The council will weigh input from Summit County Sheriff John Minor, who sent the town a strictly worded letter spelling out conditions under which the town could proceed with a display under certain exemptions to the state and county fireworks ban.
The letter also included input from Lake Dillon Fire-Rescue Chief Dave Parmley, who said that local, regional and statewide fire concerns all are factors in the decision.
Firefighting resources are already stretched thin across the state. Weather conditions on the day of the planned fireworks could be basis to say it’s a no-go, Parmley said, adding that he thinks the town council will make a good decision.
“The sheriff and I are still sorting through some things right now,” Parmley said, adding that the town would take on full responsibility and liability for any firefighting costs resulting from an errant spark or skyrocket.
The governor’s executive order does give county sheriffs the authority to make exceptions to the ban.
“We will grant permissionm under certain circumstances, under the county resolution,” Minor said. “We we will also make it crystal clear … you do so bearing all responsibility and liability.”

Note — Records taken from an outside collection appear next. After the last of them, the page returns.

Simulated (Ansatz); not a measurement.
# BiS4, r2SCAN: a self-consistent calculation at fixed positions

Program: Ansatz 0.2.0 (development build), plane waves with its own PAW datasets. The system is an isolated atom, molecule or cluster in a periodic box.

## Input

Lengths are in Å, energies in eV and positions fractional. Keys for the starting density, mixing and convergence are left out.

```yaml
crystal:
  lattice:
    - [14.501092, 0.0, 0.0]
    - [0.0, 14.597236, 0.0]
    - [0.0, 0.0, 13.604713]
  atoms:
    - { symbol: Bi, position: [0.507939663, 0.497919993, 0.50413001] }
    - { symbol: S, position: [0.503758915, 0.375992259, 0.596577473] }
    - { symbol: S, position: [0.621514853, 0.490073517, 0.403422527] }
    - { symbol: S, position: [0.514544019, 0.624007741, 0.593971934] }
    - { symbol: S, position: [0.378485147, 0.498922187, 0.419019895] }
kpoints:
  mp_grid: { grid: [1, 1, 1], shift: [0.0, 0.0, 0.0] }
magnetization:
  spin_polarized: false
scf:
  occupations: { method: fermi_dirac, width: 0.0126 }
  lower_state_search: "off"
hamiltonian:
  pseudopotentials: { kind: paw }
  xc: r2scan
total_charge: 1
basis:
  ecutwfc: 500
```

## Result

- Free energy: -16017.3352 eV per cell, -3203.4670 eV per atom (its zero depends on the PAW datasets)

Minor said the governor’s ban makes it clear there would be no state resources and no state funds should the county allow an exception. Under the county’s ban, the sheriff also has the authority to require a $5 million policy, which could cover at least part of the county’s cost in a worst-case fire scenario, he concluded.
All other Frisco holiday activities would go on as scheduled, including the popular Main Street parade.